David Moufang and Benjamin Brunn may have worked together on the marvelous Songs From The Beehive on Smallville, but on this occasion for Brunn’s own Wake Up! their solo tracks sit opposite each other. The first of the Move D offerings is in fact a collaboration that took place in St Petersburg, and it ranks amongst some of the most soothing works he has issued in a good long while. This is followed by a remastered version of Moufang’s evergreen classic “Eastman”, which sounds just as fresh and invigorating as it surely did when it first dropped in the early '90s. Brunn’s side starts with “Da Hulk”, written alongside CT Fisher and features the kind of square wave bassline you could happily sink your teeth into. “For DK” meanwhile heads into more mysterious territory with a dangerously funky swing on the drums.

Akkord - HTH 040 (Houndstooth)

After delivering their second album to Houndstooth earlier this year, Manchester collective Akkord offer their track “Gravure/Continuum” up for remixing and it gets handed over to two very worthy candidates. Fis is of course known for his work on Tri Angle and Loopy (check out the Void Comms 12" too), and his version of the track heads into ever more experimental pastures that twist and contort throughout its running time. From shards of rattling percussion through swathes of static, some quite astounding synth acrobatics emerge that toy with your emotions in a most peculiar way. Regis is on hand to deliver something with a bit more grip, dutifully chiseling away at an interlocking industrial beat structure and cloaking the surrounding space with supple sound design elements. It’s a record with two very different outcomes depending on which side you drop the needle, and when the quality is this high that can be no bad thing at all.

Endian - Finish Me EP (Secretsundaze Music)

Back when Commix released their Re:Call To Mind remix 12”s in 2010, it was clear that George Levings had a serious appetite for 4/4 music as well as the crisp techy drum and bass he and his former bandmates had built their name on. Now he’s been slowly forging a side-project as Endian, scoring releases on Electric Minds and Nonplus thus far and after a gap of two years he finally returns to the fray on Secretsundaze. The three tracks on this EP all move with a similar surefooted instinct, heading straight to the heads-down heat of the night with a punchy sound that refuses to slip into the background of the techno melee. “Finish Me” is shot through with a lick of sunshine, albeit framed by rugged drums, whereas “Dusty 2” and “Sub Tropic” make no bones about their intentions in the murkier end of the dance.

The Pagan Rites - Every Mauser & Browning (Rat Life)
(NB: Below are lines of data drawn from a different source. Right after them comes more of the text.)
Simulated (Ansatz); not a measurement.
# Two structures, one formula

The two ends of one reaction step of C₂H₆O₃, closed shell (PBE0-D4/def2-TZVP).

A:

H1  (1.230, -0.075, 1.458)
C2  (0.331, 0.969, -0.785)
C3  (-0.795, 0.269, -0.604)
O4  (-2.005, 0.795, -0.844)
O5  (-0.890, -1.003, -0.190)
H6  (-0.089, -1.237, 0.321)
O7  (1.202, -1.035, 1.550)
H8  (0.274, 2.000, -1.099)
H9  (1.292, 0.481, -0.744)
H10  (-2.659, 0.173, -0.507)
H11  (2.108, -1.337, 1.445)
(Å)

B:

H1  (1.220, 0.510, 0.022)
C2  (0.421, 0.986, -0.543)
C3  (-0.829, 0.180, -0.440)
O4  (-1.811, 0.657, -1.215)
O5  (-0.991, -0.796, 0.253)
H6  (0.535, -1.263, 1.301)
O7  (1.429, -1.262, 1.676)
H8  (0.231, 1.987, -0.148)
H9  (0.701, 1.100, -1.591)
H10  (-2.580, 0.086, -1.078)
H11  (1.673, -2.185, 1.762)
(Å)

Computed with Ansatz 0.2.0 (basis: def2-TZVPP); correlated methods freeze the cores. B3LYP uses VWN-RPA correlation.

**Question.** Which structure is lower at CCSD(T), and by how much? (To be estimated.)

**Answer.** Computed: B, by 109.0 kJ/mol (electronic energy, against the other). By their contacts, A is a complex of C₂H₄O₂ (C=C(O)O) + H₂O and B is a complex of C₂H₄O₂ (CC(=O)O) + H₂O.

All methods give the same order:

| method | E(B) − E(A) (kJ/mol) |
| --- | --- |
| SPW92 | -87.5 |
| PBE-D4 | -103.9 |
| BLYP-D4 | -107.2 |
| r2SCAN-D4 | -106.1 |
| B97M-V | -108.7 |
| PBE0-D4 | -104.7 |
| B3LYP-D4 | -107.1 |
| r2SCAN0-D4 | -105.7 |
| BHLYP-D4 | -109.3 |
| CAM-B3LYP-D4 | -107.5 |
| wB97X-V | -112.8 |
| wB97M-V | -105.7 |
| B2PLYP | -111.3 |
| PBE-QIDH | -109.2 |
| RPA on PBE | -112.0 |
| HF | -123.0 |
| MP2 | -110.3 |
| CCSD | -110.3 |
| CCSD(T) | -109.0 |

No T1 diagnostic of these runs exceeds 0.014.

As Credit 00’s Rat Life label continues to spread its wings as a worthy imprint in its own right independent of the Uncanny Valley parent label, attentions turn towards an intriguing curio dug out of obscurity. The Pagan Rites were reportedly a Swedish minimal wave act who appeared briefly on a compilation by Top Nice Records in 2010. The tracks that make up Every Mauser & Browning move with an impeccably realised early '80s thrust, even if they were indeed recorded in this century. The title track rides on a sumptuous bed of throbbing bass, providing a perfect backdrop to the laconic guitar strums and deadpan vocals. “Track 03” amps up the drum machine beats a touch while “Torpedo Ahead” comes on with a more traditional band aesthetic, and “Call Forth” finishes the EP off with a vocal drone study. Obviously a band that were enjoying trying out different approaches, it’s impressive that they made this EP sound so cohesive.